Treats, not Tricks


If there’s one lesson to learn in college, it’s that nothing brings out a person’s inner asshole like a costume. Alcohol may unhinge our self-control, but eventually, it also makes us barf, putting a stop to the insanity. A costume, on the other hand, gives the dangerous impression of anonymity, a conscious break from our usual standards of behavior.

This is the danger of an adult Halloween. Without fail, meathead guys in wigs and miniskirts display their homophobic/homoerotic tendencies, and insecure girls convince themselves that dressing up as a slutty cat is somehow empowering. Can’t you see? Wearing whiskers and showing people your tits is just not a good costume. Common sense seems to fly out the window as soon as October 31 rolls around, and unfortunately, pride and imagination go with it.

At Halloween Adventure, a gigantic costume shop, the ready-to-go ensembles for adults seem to outnumber those for children. For $59.99, you can embarrass yourself as a Sexy French Maid, or for $84.99, an erotic “Trooper” (apparently a soldier wears fishnets and a crop top—gloves not included). If you want to avoid submission and dominance, there’s always “Mermaid,” “Cave Woman,” or the inexplicable half-naked British flag. And for a mere $44.99, you can take the most giant step backwards for all womankind: The “Cherry Pie” costume consists of a bra shaped like two cherries with stems for straps, a red-and-white-checkered skirt, an apron with cherries on it, and “pie panties” which remain a mystery.
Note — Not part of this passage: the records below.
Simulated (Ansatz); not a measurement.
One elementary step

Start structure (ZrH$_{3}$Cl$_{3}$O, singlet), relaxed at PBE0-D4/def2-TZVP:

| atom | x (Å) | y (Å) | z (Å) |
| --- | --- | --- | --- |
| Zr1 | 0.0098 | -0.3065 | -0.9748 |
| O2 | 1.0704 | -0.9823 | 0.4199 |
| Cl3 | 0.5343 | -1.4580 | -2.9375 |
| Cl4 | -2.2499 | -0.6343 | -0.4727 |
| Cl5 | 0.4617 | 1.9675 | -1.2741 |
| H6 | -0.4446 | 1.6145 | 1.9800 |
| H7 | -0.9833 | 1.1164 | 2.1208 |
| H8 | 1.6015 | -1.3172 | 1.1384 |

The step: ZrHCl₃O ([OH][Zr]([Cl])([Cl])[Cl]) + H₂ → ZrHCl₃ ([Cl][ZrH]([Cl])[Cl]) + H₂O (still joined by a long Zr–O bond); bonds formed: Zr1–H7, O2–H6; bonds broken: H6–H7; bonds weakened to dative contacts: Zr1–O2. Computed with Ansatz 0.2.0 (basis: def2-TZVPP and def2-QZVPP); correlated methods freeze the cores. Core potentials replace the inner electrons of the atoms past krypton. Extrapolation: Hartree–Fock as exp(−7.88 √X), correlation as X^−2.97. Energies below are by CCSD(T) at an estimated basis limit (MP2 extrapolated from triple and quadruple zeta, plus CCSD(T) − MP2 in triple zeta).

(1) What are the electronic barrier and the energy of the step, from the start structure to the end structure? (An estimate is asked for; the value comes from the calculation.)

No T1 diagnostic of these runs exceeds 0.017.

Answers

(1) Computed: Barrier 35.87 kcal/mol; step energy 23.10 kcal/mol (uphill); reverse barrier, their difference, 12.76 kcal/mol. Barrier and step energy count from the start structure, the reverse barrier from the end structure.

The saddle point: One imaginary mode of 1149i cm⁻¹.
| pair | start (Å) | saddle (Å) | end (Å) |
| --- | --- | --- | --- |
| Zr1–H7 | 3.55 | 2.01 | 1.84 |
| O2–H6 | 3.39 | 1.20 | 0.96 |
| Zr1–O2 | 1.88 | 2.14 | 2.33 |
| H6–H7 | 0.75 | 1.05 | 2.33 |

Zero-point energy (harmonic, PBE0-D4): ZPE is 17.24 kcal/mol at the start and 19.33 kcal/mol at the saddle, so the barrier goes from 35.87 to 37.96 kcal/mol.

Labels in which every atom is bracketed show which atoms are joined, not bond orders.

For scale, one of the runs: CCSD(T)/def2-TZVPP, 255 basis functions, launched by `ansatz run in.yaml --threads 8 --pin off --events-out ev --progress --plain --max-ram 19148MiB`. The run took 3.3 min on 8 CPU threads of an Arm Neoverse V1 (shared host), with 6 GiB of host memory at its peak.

Issues of decency and self-respect aside, is there anything less creative than buying a complete costume someone else thought of? Halloween is supposed to be about horror, humor, or both—and it is also meant for children. Adults who insist on participating should be held to some standard of effort and imagination. The best Halloween memories (aside from counting up the booty) are of figuring out how to get your hair to stand up straight, getting your grotesque nose squared, or finding the perfect jacket for Frankenstein at the Salvation Army.

This doesn’t mean it has to be a difficult process. An easy approach is to choose a celebrity who died in some horrible way, and then dress as them “in Heaven.” You could also choose a character from a horror movie, like Carrie, because fake blood is awesome. In fact, being a bloody version of yourself would be more acceptable than being a French Maid. And if you insist on looking sexy, you could at least also be dead. For the cheerful, there’s the pun-y costume, though they can verge on pretentious (for example, an art school student might embody Picasso’s Blue Period, with some paint and maxi pads).

Don’t forget, you can also just stay at home.